With just about the perfect persona, and a perfect western drawl, a sports analyst on national TV was talking about an upcoming Texas/Oklahoma college football game.
“Nothin’ sets hair on fire more than seeing your biggest rival out there on the football field”, I recall the sports analyst saying.
In the game of baseball, too, nothing sets hair on fire more than the San Francisco Giants taking on their arch rivals, the Los Angeles Dodgers, in the first game of the National League Division Series. That was a big game, last Friday, on the Giants’ home turf.
The starting pitcher for San Francisco had his stuff. His ‘mechanics,’ as they say in baseball, were spot-on. Almost every pitch was a gem.
In the game of politics, the nation’s former president, Donald Trump, has been pitching his array of insults at anyone who doesn’t see things his way. Just recently, he was calling Nebraska Senator Ben Sasse — a Republican — a “loser,” a “sleazebag,” and a “quiet little boy.”
At his rally in Iowa, last Saturday, he was pitching even more vitriol at more folks.
But in contrast to all that, there was an article, in the Arizona Daily Star, about a 4,200 mile road trip that revealed something, perhaps, unexpected and refreshing about the nation’s character.
While visiting “cities small and large, like Tulsa, Lexington, Montgomery, Vicksburg, and Mattoon, Illinois,” the guest commentary writer, Rick Unklesbay, spoke with folks in all walks of life. And “not once, with anyone, did the conversation turn to politics or that our country was divided,” he noted. “Instead we spoke about the love they had for their communities.”

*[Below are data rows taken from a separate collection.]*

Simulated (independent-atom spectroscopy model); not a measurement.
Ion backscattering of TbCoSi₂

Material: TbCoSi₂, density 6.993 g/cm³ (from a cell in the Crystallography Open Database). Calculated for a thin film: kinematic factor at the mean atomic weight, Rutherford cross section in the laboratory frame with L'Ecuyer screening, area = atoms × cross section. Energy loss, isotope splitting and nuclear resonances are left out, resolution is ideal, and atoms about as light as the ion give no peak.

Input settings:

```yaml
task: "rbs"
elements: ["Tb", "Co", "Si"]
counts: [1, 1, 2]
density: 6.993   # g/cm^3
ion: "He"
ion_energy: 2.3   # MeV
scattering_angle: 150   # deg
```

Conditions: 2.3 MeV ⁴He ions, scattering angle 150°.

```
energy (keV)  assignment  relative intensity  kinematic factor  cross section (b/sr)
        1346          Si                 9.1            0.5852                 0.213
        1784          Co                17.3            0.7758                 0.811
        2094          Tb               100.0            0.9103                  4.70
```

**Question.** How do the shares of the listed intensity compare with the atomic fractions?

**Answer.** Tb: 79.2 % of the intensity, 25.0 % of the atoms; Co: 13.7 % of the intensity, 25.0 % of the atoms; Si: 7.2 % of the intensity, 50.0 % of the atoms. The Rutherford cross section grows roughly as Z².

At the Memorial for Peace and Justice in Montgomery, Mr. Unklesbay “met college students who were the docents at this stunningly beautiful yet sobering reflection on racial injustice. They wanted to make sure I soaked in the full impact of the history of injustice displayed there.”
The retired prosecutor and news junkie, as he’s described in the Daily Star, “returned home to Tucson with a different vision of America than when I’d left… people are good and honest, warm and welcoming. I feel better about our future.”
While the poet William Wordsworth’s words — “the world is too much with us” — might best describe our impressions of what’s going on these days, maybe we’re actually much better than we think.
And after pitching so many insults at so many people, maybe President #45 is getting a little fatigued? Maybe his mechanics are off? Maybe his stuff isn’t what it used to be?
As they say in sports, maybe it’s time to hang up his cleats?